Several years ago, I heard a funny interview on NPR with a lady who rescues stray dogs in Sierra Leone. This weirdo lady argued that you can judge a country by its dogs and the way the citizens treat their dogs. I thought it was a little over-simplified and “far-fetched” at the time, but after a good deal of travel, I think the crazy dog lady is right. I’m reminded how many developing countries I’ve visited where there are tons of stray dogs who aren’t cared for, and I’m afraid to approach them because they could very well have rabies! In Japan, I appreciate the fact that I have yet to see a stray dog. No pound puppies on the prowl. No mangy, rabinous dogs lurking in the shadows. It’s pretty remarkable considering the size of Tokyo and the amount of people with dogs as pets.
The birth rate in Japan is steadily declining (maybe because it’s so dern expensive to live here?), and it seems more Japanese are opting for dogs instead of children, or having fewer children + a dog.
And the clothes and accessories always seem to perfectly match the dog’s personality. The studious types are preppy. The girly-girls like to wear frilly dresses and bows.
The cool, hipster doggies are dressed a little more urban.

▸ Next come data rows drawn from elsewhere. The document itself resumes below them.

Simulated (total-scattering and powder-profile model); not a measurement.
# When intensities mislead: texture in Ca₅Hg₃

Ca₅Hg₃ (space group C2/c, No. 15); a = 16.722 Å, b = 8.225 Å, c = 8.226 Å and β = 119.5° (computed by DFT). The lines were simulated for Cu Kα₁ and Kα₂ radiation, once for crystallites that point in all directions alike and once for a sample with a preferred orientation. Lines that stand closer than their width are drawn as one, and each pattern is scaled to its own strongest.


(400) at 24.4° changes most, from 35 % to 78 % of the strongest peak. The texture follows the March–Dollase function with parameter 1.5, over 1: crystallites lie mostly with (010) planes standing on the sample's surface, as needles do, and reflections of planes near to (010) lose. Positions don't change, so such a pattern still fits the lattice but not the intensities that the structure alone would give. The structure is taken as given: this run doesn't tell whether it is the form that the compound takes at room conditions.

This doggy extremism is a complete lifestyle. Doggy strollers are everywhere. Many owners cook meals for their dogs that are tastier than the food they cook for themselves. Nursing care and health insurance for pets is not uncommon. And for that dreadful day when it’s time for Fido to go, there are pet cemeteries, pet crematories, or even the option of securing a funeral plot next to your dog.
So if we can judge a country by it’s dogs, Japan is the most sophisticated society with the smartest, coolest, and most self-actualized dogs on the planet.